Either a collar or a harness is essential to keep control of your dog and safely go for walks, but which is best for your dog? Understanding the pros and cons of each type of restraint can help you choose the option that will be safest, most comfortable and most effective for your canine companion.
A collar is a single strap that fits loosely around a dog's neck. There are many sizes, styles and designs of collars, and they are generally very affordable and easy to find at pet stores, veterinary offices or in pet sections of any grocery store. But are they best for your dog?
Pros of collars include…
- Easier and more comfortable to wear at all times
- Keep tags and licenses close at hand with ease
- Simple and easy to use
Collar cons include…
- Can cause choking if the dog pulls or twists
- Easier for a dog to slip out of by wriggling or if frightened or panicked
- Puts pressure on the neck and may cause, eye, ear, throat or thyroid problems
- Less effective for strong training or control
Harnesses fit around a dog's chest and torso, providing greater control and guidance to your pet. They are still available in different styles and sizes, as well as both back and front attachment types, but there is not quite as much stylistic variety as with collars. Depending on the manufacturer and features of the harness, they can be more costly as well. But are those dollars well spent?
Harness pros include…
- Better for dogs that pull or lunge
- Less risk of choking because there is no neck pressure with a properly fitted harness
- Not as easy for dogs to escape if the harness fits well
There are cons to harnesses, such as…
- Can be more difficult to find appropriate sizes for some dog breeds
- Disrupts the dog's coat more and is less comfortable for continuous wear
- Not as easy to attach licenses and tags in a comfortable way
- Can be harder to put on a dog that wriggles or resists
Doubling Up – Use Both
Many dog owners find it is best to use both a collar and a harness for their pet. A collar can be worn at all times to keep the dog's license, identification and tag information easily accessible, and collars are suitable for short, familiar walks or indoor training sessions. A harness, on the other hand, is often best for longer walks or when visiting new areas where the dog may get friskier and more excited.

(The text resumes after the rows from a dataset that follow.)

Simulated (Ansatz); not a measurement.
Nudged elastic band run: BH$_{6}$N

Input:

Ultimately, there is no one-size-fits-all for every dog when deciding between collars and harnesses. Consult with your veterinarian about your dog's needs and any health concerns about wearing either a collar or harness, and consider giving both a try in different ways to see which one you and your pet prefer. Once you have examined both collars and harnesses, you'll be able to decide which is best for your dog.